Overview

Adult Lepidoptera - commonly known as moths, butterflies, or simply “leps” - are important pollinators of major food crops. Many types of lep larva or caterpillars, however, injure valuable plants, including grains, sugar beets and sugarcane, cotton, tobacco, some root crops and leaf crops, many fruits, as well as timber and shade trees. To rear leps for research, our client required a custom engineered room that could provide extremely stable, healthy conditions in a controlled environment.

Custom Insectary Room

Collaboration

Conviron worked closely with the client to understand the intricacies of rearing leps indoors. For example, the scales that produce the extraordinary range of colors and patterns of the lep’s wings are corrosive and constantly shed into the surrounding environment. This presents unique challenges for a tightly controlled, highly contained insectary. Uncontrolled accumulation of the scales would make the rearing space uninhabitable for leps. Prevention tactics include the use of stainless steel screens and coated evaporator coils.

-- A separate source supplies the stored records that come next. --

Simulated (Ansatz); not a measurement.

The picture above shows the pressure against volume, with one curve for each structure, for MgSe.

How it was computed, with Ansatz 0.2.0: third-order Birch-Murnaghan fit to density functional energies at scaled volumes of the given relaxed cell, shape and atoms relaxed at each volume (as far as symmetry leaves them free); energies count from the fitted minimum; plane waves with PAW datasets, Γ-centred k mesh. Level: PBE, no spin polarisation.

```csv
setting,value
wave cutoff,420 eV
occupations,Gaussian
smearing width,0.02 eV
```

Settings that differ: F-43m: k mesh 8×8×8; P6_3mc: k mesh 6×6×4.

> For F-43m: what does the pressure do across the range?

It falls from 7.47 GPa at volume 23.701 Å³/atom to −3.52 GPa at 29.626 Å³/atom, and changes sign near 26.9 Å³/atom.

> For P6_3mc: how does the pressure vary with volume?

Working with the client, Conviron designed a unique filtration system that was easy to clean and allowed researchers to focus their efforts on their experiments without interference from frequent maintenance and costly downtime.

Solution

The customized chamber featured horizontal airflow at uniform temperature and humidity to provide a healthy, stable environment for the insects. The design incorporated a robust three-stage filtration system to remove the scales shed by the leps from the rearing area. The first stage incorporated an easy-to-remove woven filter on the back plenum to catch larger particles. Snap locks granted quick access and convenient replacing of this filter. The latter two stages eliminated the smallest particles from the air before recirculation with a bank of pleated and true HEPA filters.

Conviron developed a novel testing methodology to validate the environmental stability of the chamber and, more importantly, the filtration system’s ability to remove the scales from the room. A laser spectrometer was used to measure the rate at which scale-sized particles could be removed from the environment by the filtration system. The testing validated that the chamber returned to the required baseline level for airborne particles within minutes of introducing sample particles into the rearing area.